The china factory at Madeley was established and conducted by Thomas Martin Randall who, prior to engaging in this enterprise, was a member of the firm of Robins and Randall, Burnsbury Street, Islington, china decorators. During the great popularity of Nantgarw and Swansea china, Mortlock, the London china dealer of Orchard Street, was ready to take every bit of it he could get, whether decorated or "in the white." As a matter of fact, a great deal of it was shipped to London in the white and there decorated, as already mentioned in the account of Nantgarw china. One of the firms that executed much of the decoration was that of Robins and Randall. A considerable amount of the Welsh china, when decorated in the Sevres manner was profitably sold as "Old Sevres," for its highly translucent, glassy body closely resembled the earlier French paste. Randall was well aware of the lucrative business to be done in both the Welsh and the old French chinaware, and this knowledge doubtless encouraged him to undertake his manufacturing scheme. Being an experienced chemist, as well as a capable decorator, he was thoroughly familiar with all the processes of making soft paste porcelain. When he severed his connexion with the London firm and went to Madeley, in 1825, he was well prepared for the making of soft paste porcelain.
Two kinds of china were made at Madeley and a third kind was decorated there. There was a soft paste china that was very like the porcelain of Nantgarw, Swansea and the earlier Sevres; there was a china whose body was somewhat harder and this was produced in a more essentially commercial manner; and there was French chinaware imported in the white, or bearing only slight decorations that could be removed with acid, and of this large quantities were decorated.

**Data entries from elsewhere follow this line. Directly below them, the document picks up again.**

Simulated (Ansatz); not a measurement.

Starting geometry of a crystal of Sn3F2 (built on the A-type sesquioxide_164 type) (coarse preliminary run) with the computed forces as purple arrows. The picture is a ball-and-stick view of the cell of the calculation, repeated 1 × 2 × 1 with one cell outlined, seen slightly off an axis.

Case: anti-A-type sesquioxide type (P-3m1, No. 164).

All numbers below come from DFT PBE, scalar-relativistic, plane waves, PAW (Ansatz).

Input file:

In I840 Randall, having acquired a comfortable fortune and being well advanced in years, retired from business and the Madeley factory was closed.
THE BODY. The china dealers considered the Madeley body the nearest approximation to the old Sevres soft paste ever made. It was just as translucent as the finest Nantgarw porcelain, but more creamy in tone and, therefore, possessed of the mellow quality characteristic of the best old Sevres. The Nantgarw was often like snow in the whiteness of its tone; the Madeley paste was more like cream or rich milk. The harder paste had much the same appearance. There was no bone-ash used in the composition.
THE GLAZE. The glaze had the same general resemblance to the old French glaze as the body had to the Sevres paste.
ARTICLES MADE AND CONTOUR. The articles chiefly made at the Madeley works were tea services, sweetmeat dishes, cake trays, wine coolers, candlesticks, spill vases, cabinet cups and covers, dishes, plates and general tableware and decorative accessories. Besides, there were occasional plaques for furniture inlay and a few statuettes and figures. The contours were both those characteristic of the period and those typical of Sevres and the other Parisian factories in the latter portion of the eighteenth century.
TYPES OF DECORATION. At Madeley the most capable decorators were employed and nearly all the decoration was distinctly in the French eighteenth century manner, especially in the particulars more or less typical of Sevres. This following of French fashions was so much the case that not a little of the Madeley china was habitually sold by the dealers at high prices as old Sevres, and some of them were exceedingly annoyed at "the old Quaker," as they called Randall, because he would not forge the Sevres marks. On both varieties of paste produced at Madeley the decorations included flowers, fruit, birds, amorini, delicately executed landscapes and pastoral scenes after the fashion of Watteau and the painters of his school, along with Rococo scrolls and other incidents of embellishment. The gilding was good and was often of an elaborate character. A number of good ground colors were used, the most successful of which were rose Pompadour, turquoise blue, apple-green, and pink.
THE MARKS. Neither kind of Madeley paste shows any marks. This absence of marks made it very easy for dealers when they wished to do so-as it seems a number of them did-to forge marks. Whatever marks were on the French china decorated at Madeley were allowed to remain.